Chinese shoppers in Beijing. Photo by klarititemplateshop.com available at Flickr.com under Creative Commons license.
Let's Talk About China's GDP
Through the strength of its economic growth figures year after year, China has projected an image of fundamental economic strength. But a closer look at the numbers exposes profound structural issues that should help cool down fear and envy in the West.
However you read China’s economic numbers, they point to dramatic change over the past four decades. Many of these numbers will already be familiar to European readers. But let's run through some of the essentials — before we subject the assumptions that come with them to greater scrutiny.
First, according to official data, the average GDP growth rate in China from 1978 to 2018 was 9.5 percent. Per capita GDP rose during that period from 100 dollars to more than 9,000 dollars. China’s total GDP last year exceeded 90 trillion yuan, or about 13.6 trillion dollars at current rates of exchange.
KEY POINTS
- Since the "opening up and reform" policy, economic performance has become a core source of ruling legitimacy of the Chinese Communist Party. To deal with this political imperative, statistical distortions and manipulations are inevitable.
- With the pattern of infrastructure-led GDP growth, China's apparent economic strength does not reflect the efficiency of resource usage and wealth accumulation.The high-speed rail network with its expanding public debt, for example, is criticised as "a gray rhino".
- The largest danger for China's economy is its high dependency on the overheated real estate market, more than a quarter of outstanding loans in the financial system is related to this sector, and more than 77 percent of household assets are vested in housing.

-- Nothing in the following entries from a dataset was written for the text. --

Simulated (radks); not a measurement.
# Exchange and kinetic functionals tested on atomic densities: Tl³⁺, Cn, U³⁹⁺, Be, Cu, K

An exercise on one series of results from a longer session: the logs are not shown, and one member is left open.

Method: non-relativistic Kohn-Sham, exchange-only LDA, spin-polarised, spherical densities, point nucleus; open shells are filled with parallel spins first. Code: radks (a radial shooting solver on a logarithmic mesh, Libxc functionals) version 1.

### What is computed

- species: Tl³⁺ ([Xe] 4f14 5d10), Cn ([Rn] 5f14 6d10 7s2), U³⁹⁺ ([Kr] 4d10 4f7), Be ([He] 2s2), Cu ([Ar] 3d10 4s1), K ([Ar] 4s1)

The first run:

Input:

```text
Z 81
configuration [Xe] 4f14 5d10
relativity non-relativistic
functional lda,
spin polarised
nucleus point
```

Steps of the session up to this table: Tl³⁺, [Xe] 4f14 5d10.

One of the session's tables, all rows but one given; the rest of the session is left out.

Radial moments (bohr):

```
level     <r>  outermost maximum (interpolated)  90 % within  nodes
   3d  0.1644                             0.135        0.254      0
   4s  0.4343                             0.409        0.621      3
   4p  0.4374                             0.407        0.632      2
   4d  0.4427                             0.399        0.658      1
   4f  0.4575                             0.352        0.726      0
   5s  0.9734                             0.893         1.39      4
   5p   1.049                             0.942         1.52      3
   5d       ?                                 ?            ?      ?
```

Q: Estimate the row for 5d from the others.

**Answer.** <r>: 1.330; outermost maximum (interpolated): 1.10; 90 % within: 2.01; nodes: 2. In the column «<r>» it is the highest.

- To delay the bursting of the real estate bubble, China has been pumping liquidity into the economy so the gap between M2 and GDP is widening. The US accuses China for gaining an unfair advantage by lowering its exchange rate. But the real problem is, with abandoning capital controls and free convertibility of the yuan against the dollar, the RMB would go into free fall.
The International Monetary Fund (IMF) puts total global GDP in 2018 at 84.84 trillion dollars, which has China accounting for 16.03 percent, second only to the United States (with a GDP of 20.5 trillion dollars). Globally speaking, this means that China is now the world’s second-largest economic power.
Changes to China’s economic landscape behind the figures have been equally profound. The middle class — as determined by home and car ownership — has now reached roughly 300 million. One in 900 Chinese are US-dollar multimillionaires, and one in 14,000 Chinese are billionaires. As a result, China has become the world’s largest market for luxury cars as well as other luxury goods.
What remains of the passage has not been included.